8.10 Wh-Movement
Check Yourself
1. Which tree diagram correctly represents the Deep Structure for the question, “Who did Brenda see at the gym?”
2. Which tree diagram correctly represents the Surface Structure for the question, “Where did you get that hat?”
3. Which tree diagram correctly represents the Surface Structure for the question, “Why should I trust you?”
Video Script
In the last unit, we extended our model of the syntax component of the mental grammar. The idea is that we draw words, morphemes and features from our mental lexicon, and the operation MERGE combines them using X-bar principles. The structure that MERGE generates is called a Deep Structure; it’s the underlying form of a sentence that we hold in our minds, but it’s not always exactly like the form that we speak out loud. For some sentences, a second operation, MOVE, takes some elements from the Deep Structure and moves them to another position in the Surface Structure.

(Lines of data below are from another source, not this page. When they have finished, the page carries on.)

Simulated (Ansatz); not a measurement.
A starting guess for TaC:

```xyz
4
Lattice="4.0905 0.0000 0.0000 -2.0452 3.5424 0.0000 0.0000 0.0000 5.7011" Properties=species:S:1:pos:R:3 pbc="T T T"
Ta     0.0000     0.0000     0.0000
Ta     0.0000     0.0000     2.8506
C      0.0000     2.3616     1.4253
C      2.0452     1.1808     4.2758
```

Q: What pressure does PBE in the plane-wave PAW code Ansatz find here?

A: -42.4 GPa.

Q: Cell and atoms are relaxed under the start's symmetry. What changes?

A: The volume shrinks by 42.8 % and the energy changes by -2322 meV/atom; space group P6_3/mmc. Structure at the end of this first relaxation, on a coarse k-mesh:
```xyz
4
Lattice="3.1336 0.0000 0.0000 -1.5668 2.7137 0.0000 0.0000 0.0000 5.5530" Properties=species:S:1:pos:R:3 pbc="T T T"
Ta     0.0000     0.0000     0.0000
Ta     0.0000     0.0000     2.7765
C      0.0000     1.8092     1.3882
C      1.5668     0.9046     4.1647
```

The MOVE operation that we’ve seen so far takes a head and moves it to another head position, leaving a trace behind. For obvious reasons, this kind of movement operation is called head movement, and the primary job that head movement does is to form yes-no questions. For this question, Has Faiza eaten lunch yet?, there’s only a small set of possible answers that are grammatical: yes, no, I don’t know, maybe.
But of course, yes-no questions aren’t the only kinds of questions we ask in English. Take a look at these questions:
What is Ramesh cooking?
Who is he cooking for?
When is Leela arriving?
Where did he buy the ingredients?
Why is he making samosas?
How do they taste?
These questions don’t take Yes or No as their answers, they take phrases.
What is Ramesh cooking? Samosas.
Who is he cooking for? Leela.
When is Leela arriving? In an hour.
Where did he buy the ingredients? At the store.
Why is he making samosas? Because Leela loves them.
How do they taste? Delicious!
We call these wh-questions because most of the English words that we use in these questions are spelled with “wh”. Notice that how counts as a wh-word even though it doesn’t have the letter “w” in it.
What we’re observing here is the Surface Structures of these wh-questions. What might their Deep Structures be? To figure that out, let’s think about what the corresponding declarative sentence would be: imagine the situation where we’re answering each question with a full sentence.
Ramesh is cooking samosas.
He is cooking for Leela.
He bought the ingredients at the store.
Our theory claims that in the Deep Structure of a wh-question, the wh-phrase is generated in the position that it would occupy if it were the answer to the question. In other words, the Deep Structure of the sentence, What is Ramesh cooking is really, Ramesh is cooking what. That wh-word what is a pronoun that stands in for the Noun Phrase that refers to what he really is cooking. In the situation where we’re asking this question, we don’t know that the answer to the question is samosas, so we need a question word that lets us refer to the samosas without knowing their identity. The wh-word what does that job and the idea is that the structural relationship between the verb cooking and the pronoun what is the same as the structural relationship between cooking and samosas.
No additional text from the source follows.